The Appeal of the Remote

Sure, I read Shakespeare at the appointed times in school, but when I attend a play these days, the language and world it reveals still surprises me.

I’ll arrive without much thought, and find myself startled in the first few minutes. I can’t understand a word these people are saying! Five minutes go by and I realize that I need to change my thinking. I have to listen more carefully. I keep working at it. After about ten minutes, I finally begin to catch up with the sensibility and pacing. After twenty minutes, I’m fully there, following most everything. By the end, the language seems natural and normal, and I feel like I’ve experienced something completely different from the every day. It is more memorable and meaningful because of it. I’ve applied myself and taken more away.

I’m pretty sure I’m not alone in this. Shakespeare is not our vernacular. It hasn’t been for hundreds of years, and probably wasn’t even in the author’s time. It asks something from us. The meaning is not entirely obvious. The richness and fullness of the text is something we are called upon to discover. It is not given to us in our own language. It is a challenge for us and we rise to the occasion.

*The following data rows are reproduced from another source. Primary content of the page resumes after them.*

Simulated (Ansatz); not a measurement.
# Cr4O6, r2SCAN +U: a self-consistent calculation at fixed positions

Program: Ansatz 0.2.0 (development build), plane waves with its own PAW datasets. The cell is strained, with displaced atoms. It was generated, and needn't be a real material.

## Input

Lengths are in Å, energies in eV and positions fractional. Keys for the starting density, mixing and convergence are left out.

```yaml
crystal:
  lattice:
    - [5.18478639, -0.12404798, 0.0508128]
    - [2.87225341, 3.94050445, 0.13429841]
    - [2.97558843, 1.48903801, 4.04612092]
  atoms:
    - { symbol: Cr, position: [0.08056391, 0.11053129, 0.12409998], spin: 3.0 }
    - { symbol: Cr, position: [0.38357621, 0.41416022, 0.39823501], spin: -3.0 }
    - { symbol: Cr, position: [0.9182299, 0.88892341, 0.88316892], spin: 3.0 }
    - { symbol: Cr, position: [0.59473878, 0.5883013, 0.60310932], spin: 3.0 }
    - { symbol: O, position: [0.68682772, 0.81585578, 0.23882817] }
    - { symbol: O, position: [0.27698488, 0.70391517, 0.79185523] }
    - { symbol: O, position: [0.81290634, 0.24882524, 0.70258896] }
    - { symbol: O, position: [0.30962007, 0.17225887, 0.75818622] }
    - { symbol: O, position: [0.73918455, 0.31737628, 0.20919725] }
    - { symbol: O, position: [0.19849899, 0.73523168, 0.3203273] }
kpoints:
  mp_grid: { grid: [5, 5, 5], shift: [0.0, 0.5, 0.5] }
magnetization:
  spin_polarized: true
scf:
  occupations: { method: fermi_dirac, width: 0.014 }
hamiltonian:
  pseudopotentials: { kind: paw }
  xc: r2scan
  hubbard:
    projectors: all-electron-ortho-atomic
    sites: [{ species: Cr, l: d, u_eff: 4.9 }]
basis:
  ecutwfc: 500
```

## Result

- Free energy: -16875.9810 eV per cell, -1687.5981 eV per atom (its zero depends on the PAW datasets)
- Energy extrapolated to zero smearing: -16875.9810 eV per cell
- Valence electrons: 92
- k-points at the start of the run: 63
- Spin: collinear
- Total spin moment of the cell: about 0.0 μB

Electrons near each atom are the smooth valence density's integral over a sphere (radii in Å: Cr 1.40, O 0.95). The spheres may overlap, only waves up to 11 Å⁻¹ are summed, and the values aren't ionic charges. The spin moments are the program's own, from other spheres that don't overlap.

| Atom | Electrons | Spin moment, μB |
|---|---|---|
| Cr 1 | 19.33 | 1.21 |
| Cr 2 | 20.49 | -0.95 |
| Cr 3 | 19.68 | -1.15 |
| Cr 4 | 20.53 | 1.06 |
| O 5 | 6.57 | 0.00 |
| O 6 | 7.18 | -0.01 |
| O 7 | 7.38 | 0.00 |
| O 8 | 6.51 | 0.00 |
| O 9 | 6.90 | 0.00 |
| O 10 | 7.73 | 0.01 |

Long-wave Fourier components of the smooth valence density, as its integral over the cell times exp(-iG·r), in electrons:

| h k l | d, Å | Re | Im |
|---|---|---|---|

You know where I’m going with this, as it pertains to sacred liturgy and music. A common assumption is that the music of the Mass. must be immediate and accessible, familiar enough to people so that they are happy as with pop music. If it is distant, remote, too challenging, much less in another language like Latin, the meaning will escape people. People don’t like that so they will stop coming.

I don’t believe a word of this conventional wisdom. The opposite is true. Remoteness asks something of us. It calls on us to apply ourselves in a special way. In so doing, it introduces us into a realm that is not the same as we encounter in everyday conversation.

Consider too that not even pop music embraces the view that more familiar is always better. Before lyrics of songs were posted on the web, I couldn’t understand even a third of what many rock singers were singing. And it is even more intense in a world like rap, which uses a language set that is radically unfamiliar — terms we don’t use every day because they are supposedly from the ‘hood and are not ours.

For years I dismissed rap music as nothing but racket. But the other day, I really tried to figure out its appeal, especially given its amazing triumph in nearly all genres of music. It is hard to escape some rap styles even in the most bubble-gum pop music you find in the top 40. Rap is ubiquitous.

So I decided to figure it out to my own satisfaction. Once you get passed the profanity and the lewdness, what you find is actually very surprising. Some of it has a dry wit, a funny storytelling talent, hilarious words and rhymes. There is even a brilliance to it all once you consider it on its own merits.

However, none of this is discoverable on first listening mainly because, as with Shakespeare, the language is radically unfamiliar. You have to listen extremely carefully to discover the narrative. But once you do, you find the aspects of it that are revealing of a world most of us do not know. Rap provides a picture of a different realm — except in all its grittiness and peculiarities.

Why, then, do people insist on driving liturgical music down to the point that it is immediately accessible to us, offers no intellectual challenge, offers no spiritual challenge? Why do people imagine that liturgical music cannot meet anyone’s needs until it becomes more and more like a commercial jingle and feeds only the simplest possible understanding of the faith?

This same debate took place over the new Missal. People said that the language was too difficult and remote, that it is not written in the plain language of the people so therefore it won’t connect with anyone. Indeed, the screams against the proposed Missal came close to hysteria, implying that people were being robbed of a simple faith and being given a replacement that is utterly incomprehensible. This was the rap on MR3.

Now, one year later, every survey shows the opposite. The Institute for Policy Research & Catholic Studies, The Catholic University of America, and the Center for Applied Research in the Apostolate, Georgetown University, took a survey of Catholics and found that the new Missal is overwhelmingly approved by Catholics, especially those who attend Mass every week.

“Catholics who attend Mass weekly are among the most likely to agree that the new translation of the Mass is a good thing. Eighty-four percent responded as such (47 percent strongly agree with this statement). By comparison, 63 percent of those who rarely or never attend Mass agree with this statement (only 4 percent strongly agree).”

The more that people attend Mass, the more inclined they are to like the new Missal. The unfamiliar turns out to be the enticement. The remoteness of the language causes people to draw closer to it, not be repelled by it. This should not be surprising. This is what we see in many areas of life. It it counterintuitive but nonetheless true.

Another factor is present too. The new Missal is truer to the Missal text itself, a better expression of the essential message of the ritual itself. It is not trying to be something it is not. It is the real thing. You can sense the integrity from the pews. It is a more believable expression of the faith. Yes, it requires more of us, but that is a good thing. As with other enduring aspects of literature and art, it reveals its truths to us only once we have made some degree of effort to overcome the distance it seems to have from our daily lives.

As usual, if we just get over our own subjective sense of what should work and what we should do, and defer to the history and tradition, doing what the Church asks of us, we will find more success in the end, as musicians or whatever role we happen to play in the production of the liturgical art. It never really works to try to outsmart tradition.